Gaither Troutman Pope
Painter Gaither Troutman Pope is best known for his landscapes of Louisiana's prairies and dark swamps influenced by nineteenth-century Luminist painters.
Gaither Troutman Pope’s contemporary paintings of the Louisiana landscape do not employ the characteristic realism commonly found in works by Victorian painters. Instead, his depictions of watery prairies and dark swamps are intuitive and as devoted to light as those of nineteenth-century Luminist painters.

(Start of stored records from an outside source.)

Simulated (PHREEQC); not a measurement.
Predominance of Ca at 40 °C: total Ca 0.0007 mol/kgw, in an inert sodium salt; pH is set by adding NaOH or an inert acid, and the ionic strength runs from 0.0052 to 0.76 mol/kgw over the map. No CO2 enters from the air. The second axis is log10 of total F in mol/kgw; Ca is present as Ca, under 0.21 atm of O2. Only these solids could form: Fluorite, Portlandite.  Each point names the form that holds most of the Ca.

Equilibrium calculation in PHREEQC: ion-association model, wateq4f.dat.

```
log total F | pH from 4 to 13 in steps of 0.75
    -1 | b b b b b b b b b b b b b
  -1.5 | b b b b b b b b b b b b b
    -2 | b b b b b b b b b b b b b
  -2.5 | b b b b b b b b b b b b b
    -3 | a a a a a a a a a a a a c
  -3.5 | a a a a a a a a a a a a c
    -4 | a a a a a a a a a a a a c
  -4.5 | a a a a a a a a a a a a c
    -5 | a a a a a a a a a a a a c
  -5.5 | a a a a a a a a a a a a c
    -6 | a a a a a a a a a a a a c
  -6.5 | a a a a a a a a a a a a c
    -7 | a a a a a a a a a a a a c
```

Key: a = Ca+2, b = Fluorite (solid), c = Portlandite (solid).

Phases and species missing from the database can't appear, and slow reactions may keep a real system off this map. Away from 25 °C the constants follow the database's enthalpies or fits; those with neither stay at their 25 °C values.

Born on July 27, 1953, in Jackson, Mississippi, Pope resides in Baton Rouge and teaches drawing and painting at Nicholls State University in Thibodaux. “As Baton Rouge is to Louisiana, Jackson is the pivotal line between northern and southern Mississippi,” Pope wrote in 2011. “In all of my years in Mississippi, I was always attracted to the southern part of the state, especially the coastal region with its salt marshes and swamps, its barrier islands, and bay area, so remote in comparison to other coastal areas in the Southeast U.S. where tourists flock to each year. As a young man, while in the employ of an architectural/engineering firm in Jackson, I spent much time on a survey crew in the Waveland and Bay St. Louis area of the coast and it was at this time that I became fully entrenched in the magic of the region. By ‘magic,’ I truly mean a sort of mystical energy that exists in this region that is, for me, very palatable. It has been this sense of mystery that has drawn me ever more south throughout my adult life. When I began living in Baton Rouge as a graduate student at LSU in the early ‘90s, I knew then that I would be very reluctant to leave after grad school. I never did leave.”
With degrees in art from Tougaloo College in Jackson and a master of fine arts from Louisiana State University, where he studied under Robert Warrens, Michael Crespo, Melody Guichet, Robert Hausey, Christopher Johns, and Edward Pramuk, Pope says the artists who had the most influence on his work were the nineteenth-century American painters known as the Luminists, and others later in the century such as Ralph Blakelock and George Inness. “The appeal of these artists to me is not formal alone,” he once wrote, “nor is their subject matter exclusively what draws me to them; there is also a sense of a sort of spiritual connection to them. They worked in relative isolation and they used the elements of their respective terrain to impart the emotive qualities symbolized by the land. While I don’t (and can’t) attempt to effect the temperament of a nineteenth century painter in my work, I still believe their approach to the landscape has validity in our time, especially here in Louisiana where so much of our collective perspective on the world is keyed to our relationship with the land.”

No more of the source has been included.